Skip to content

Memory System

teststop maintains a confidence score per system area that persists across runs. This is the mechanism that makes tests reduce over time as confidence builds.


Overview

When teststop runs, it updates a JSON file at .teststop/memory.json. Each system area (e.g., auth, checkout, api) gets a confidence score between 0.0 and 1.0.

The principle is simple:

  • Passes increase confidence
  • Failures decrease confidence
  • Proven areas are retired and stop being tested aggressively
  • New or changed areas start at 0% and require proof before they're trusted

Confidence Scoring Formula

teststop uses exponential approach — the same math used in signal processing to converge on a stable value.

Pass (confidence increase)

new = old + PassWeight × (1.0 − old)

Where PassWeight = 0.19.

This means: - Each pass brings confidence 19% closer to 1.0 - The first pass: 0.0 → 0.19 - Second pass: 0.19 → 0.34 - Fifth pass: ~0.62 - Tenth pass: ~0.87 - Fifteenth pass: ~0.96 (retirement threshold: 0.95)

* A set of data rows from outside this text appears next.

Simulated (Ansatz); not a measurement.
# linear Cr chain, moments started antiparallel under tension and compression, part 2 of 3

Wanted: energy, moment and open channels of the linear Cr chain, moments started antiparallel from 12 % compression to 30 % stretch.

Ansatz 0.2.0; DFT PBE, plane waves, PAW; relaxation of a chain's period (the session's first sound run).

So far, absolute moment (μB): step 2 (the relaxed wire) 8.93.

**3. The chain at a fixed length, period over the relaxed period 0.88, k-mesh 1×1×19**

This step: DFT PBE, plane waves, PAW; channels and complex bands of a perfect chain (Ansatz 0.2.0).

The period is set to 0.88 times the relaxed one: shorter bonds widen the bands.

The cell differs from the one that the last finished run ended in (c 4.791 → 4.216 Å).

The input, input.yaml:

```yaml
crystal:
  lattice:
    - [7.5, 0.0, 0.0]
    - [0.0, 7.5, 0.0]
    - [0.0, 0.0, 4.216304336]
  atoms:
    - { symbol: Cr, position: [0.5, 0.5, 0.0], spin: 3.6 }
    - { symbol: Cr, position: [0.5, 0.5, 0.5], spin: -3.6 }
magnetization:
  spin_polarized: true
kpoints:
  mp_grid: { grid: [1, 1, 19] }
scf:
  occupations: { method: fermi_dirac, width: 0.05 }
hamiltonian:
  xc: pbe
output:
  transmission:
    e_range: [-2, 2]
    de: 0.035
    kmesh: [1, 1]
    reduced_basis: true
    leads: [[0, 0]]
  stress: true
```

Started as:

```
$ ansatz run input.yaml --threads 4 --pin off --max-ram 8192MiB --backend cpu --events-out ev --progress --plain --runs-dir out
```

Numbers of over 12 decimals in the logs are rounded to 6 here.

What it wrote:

Failure (confidence decrease)

new = old − FailPenalty

Where FailPenalty = 0.30.

A single failure drops confidence by 0.30 — significant. An area that has been building confidence for 10 runs can be sent back to "needs attention" status by one failure.

Constants

Constant Value Purpose
PassWeight 0.19 Confidence increase per pass
FailPenalty 0.30 Confidence drop per failure
RetirementThreshold 0.95 Retire when confidence ≥ this
VolatileThreshold 0.75 Focus testing below this
StableThreshold 0.95 Reduce testing at or above this

Maturity Stages

Each area has a maturity stage that reflects where it is in the confidence journey:

Stage Confidence Range Meaning
new < 40% Untested or recently failed — needs full attention
growing 40% – 70% Building confidence — still needs regular testing
mature 70% – 90% Well-tested — lighter coverage is appropriate
legacy ≥ 90% Proven reliable — minimal additional testing needed

Retirement

An area is retired when both conditions are met:

  1. Confidence ≥ 0.95
  2. Test count ≥ 15

The dual gate prevents false retirement from a lucky streak on a new, under-tested area. After ~15 clean passes (~95% confidence), the area is genuinely proven.

Retired areas are: - Written to .teststop/retired.json - Marked "retired": true in memory.json - Excluded from future mandate generation - Never deleted — they remain as a historical record

If a retired area regresses (introduced in the mandate again with failures), it immediately loses its retired status on the next run.


The Memory File

.teststop/memory.json is a human-readable JSON file. Here's an example after several runs:

{
  "areas": {
    "auth": {
      "name": "auth",
      "confidence": 0.6156,
      "test_count": 5,
      "pass_count": 5,
      "fail_count": 0,
      "last_tested_at": "2025-05-21T10:30:00Z",
      "maturity_stage": "growing",
      "retired": false
    },
    "checkout": {
      "name": "checkout",
      "confidence": 0.3439,
      "test_count": 2,
      "pass_count": 2,
      "fail_count": 0,
      "last_tested_at": "2025-05-21T10:30:00Z",
      "maturity_stage": "new",
      "retired": false
    }
  },
  "created_at": "2025-05-21T10:00:00Z",
  "updated_at": "2025-05-21T10:30:00Z",
  "version": 1
}

What to Commit

Commit memory.json — it's the accumulated proof that your system works. Your team shares the same confidence baseline when you check it in.

Do not commit .teststop/runs/ — run history is gitignored by default.

Suggested .gitignore additions (teststop adds these automatically):

.teststop/runs/

Keep:

.teststop/memory.json     ← commit this
.teststop/retired.json    ← commit this

Memory Commands

# Show confidence state as a table
teststop status

# Show raw memory.json (pretty-printed)
teststop memory

# Reset memory (with confirmation)
teststop memory --reset

# Skip confirmation prompt
teststop memory --reset --yes

How the Mandate Uses Memory

The memory drives how aggressively each area gets tested:

  • Volatile areas (< 75% confidence) → the mandate says "focus here, these are unproven"
  • Stable areas (≥ 95% confidence) → the mandate says "these are proven, reduce coverage"
  • Retired areas → not mentioned in the mandate at all

This means the AI naturally generates more scenarios for weak areas and fewer for strong ones — without you configuring anything.


Resetting Memory

If you've made significant changes to a system area and want teststop to re-evaluate it from scratch:

teststop memory --reset --yes

This deletes memory.json and retired.json. The next run starts from zero confidence on all areas.

Warning

Resetting memory deletes all accumulated confidence proof. Only do this after major refactors or when you want a clean slate. The historical data cannot be recovered after reset.